Posted on 11/03/2014 2:09:43 PM PST by SeekAndFind
Technological advances in hydraulic fracturing have fueled what some call the Great American Shale Boom. Oil and natural gas extracted from shale basins have left the US flush with energy. It's been a boon for US energy-related jobs and equipment suppliers.
But it's not cheap to tap these so-called unconventional plays.
In other words, crashing oil prices will soon make many of these energy sources money-losing projects. Morgan Stanley estimates the average breakeven oil price for these US plays to be about $76 to $77 per barrel. Goldman Sachs puts that number at closer to $75.
If the price of oil can't cover production expenses and these companies are forced to idle their operations, then you could expect spending to drop, jobs to get cut, and delinquencies and defaults to rise.
To make matters more complicated, many of these energy companies are financing their operations by borrowing in the junk-bond market, which means borrowing rates are relatively high.
(Excerpt) Read more at businessinsider.com ...
Hmmm...sound familiar Doc?
Not too smart. Seems like they are in a classic price trap.
BTTT
“Oil” does NOT equal purely energy. If the industry suddenly stopped producing you have no idea how high prices (across the board, on everything) would actually go. “Oil” is refined into many, MANY different forms for countless uses from (yes, fuel) what goes into our tanks, fertilizers, the saran wrap in your kitchen drawer to makeup sold in department stores. There are not very many products or consumables “out there” that do not use some form of oil. (It is kind of like it was put here for our use; creepy huh?)
No increase in government taxes and greater government interference in the market.
hahaha....clever.
Low prices will increase consumption and demand. Prices seesaw back and forth as capacity and demand try to catch up to one another.
It’s called The Market. (As I’m sure you and most FReepers understand.) The weak and marginal plays and players will get weeded out and some sort of equilibrium will be established until some other influence enters into the equation, like a relaxation on exports. Exposure to international pricing signals will raise prices and encourage more production.
Good. The USA engineers are forcing Mid East pirates to play. Charge to much we ramp up the fracking.
Like the old travel ads said "Ski Me."
I wonder how much the Saudis pay them to write that dribble.
Amazing, though, isn’t it how so many have lost faith in or are entirely ignorant of the existence and functions of markets?
It is common knowledge, the US has more than adequate suppies of oil should the environmentalists be shut the hell up and told to stay out of the way. Fracking has been a good thing for the US and the natural gas supply.
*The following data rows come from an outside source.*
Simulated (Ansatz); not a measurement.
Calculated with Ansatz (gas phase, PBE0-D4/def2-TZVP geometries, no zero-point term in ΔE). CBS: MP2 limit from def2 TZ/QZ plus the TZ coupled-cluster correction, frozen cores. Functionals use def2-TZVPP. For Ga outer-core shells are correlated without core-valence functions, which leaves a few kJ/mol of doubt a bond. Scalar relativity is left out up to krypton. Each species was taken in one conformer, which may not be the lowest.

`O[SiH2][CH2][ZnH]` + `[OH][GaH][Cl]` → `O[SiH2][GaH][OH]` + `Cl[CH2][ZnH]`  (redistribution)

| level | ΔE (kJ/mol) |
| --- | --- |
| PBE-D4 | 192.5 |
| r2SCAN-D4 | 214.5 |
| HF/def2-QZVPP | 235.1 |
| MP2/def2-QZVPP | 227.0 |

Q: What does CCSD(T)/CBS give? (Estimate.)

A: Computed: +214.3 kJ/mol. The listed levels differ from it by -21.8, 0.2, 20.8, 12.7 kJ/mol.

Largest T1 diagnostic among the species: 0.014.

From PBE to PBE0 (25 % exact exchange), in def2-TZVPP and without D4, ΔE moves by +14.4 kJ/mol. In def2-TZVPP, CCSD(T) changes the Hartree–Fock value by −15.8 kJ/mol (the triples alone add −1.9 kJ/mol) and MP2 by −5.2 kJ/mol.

Thank you for sharing, Morgan Stanley and Goldman Sachs.
Now go to hell.
The gov't has 0% interest and should help finance same. Talk about building infrastructure.....
How many days reserve do you think we need for OPEC imports?
Why after a few years of increasing our own domestic supply should the government start building more reserve?
So called conservatives wanting more government regulations, taxes and spending sounds insane.
An article I read yesterday pegged the breakeven about $10 lower than the mid-70 dollar figure from Morgan-Stanley. I think the oil companies have got longer staying power than M-S is allowing for unless they’ve borrowed at too high of a rate, as noted by one poster. This will be a factor that separates the buyers from the sellers.
RE: Thank you for sharing, Morgan Stanley and Goldman Sachs.
I have a strong feeling you don’t like either of these two companies.... :)
Is USA getting more oil from USA than Saudi Arabia now? Does anyone know?
Don’t worry. The price of oil will go back up after the election.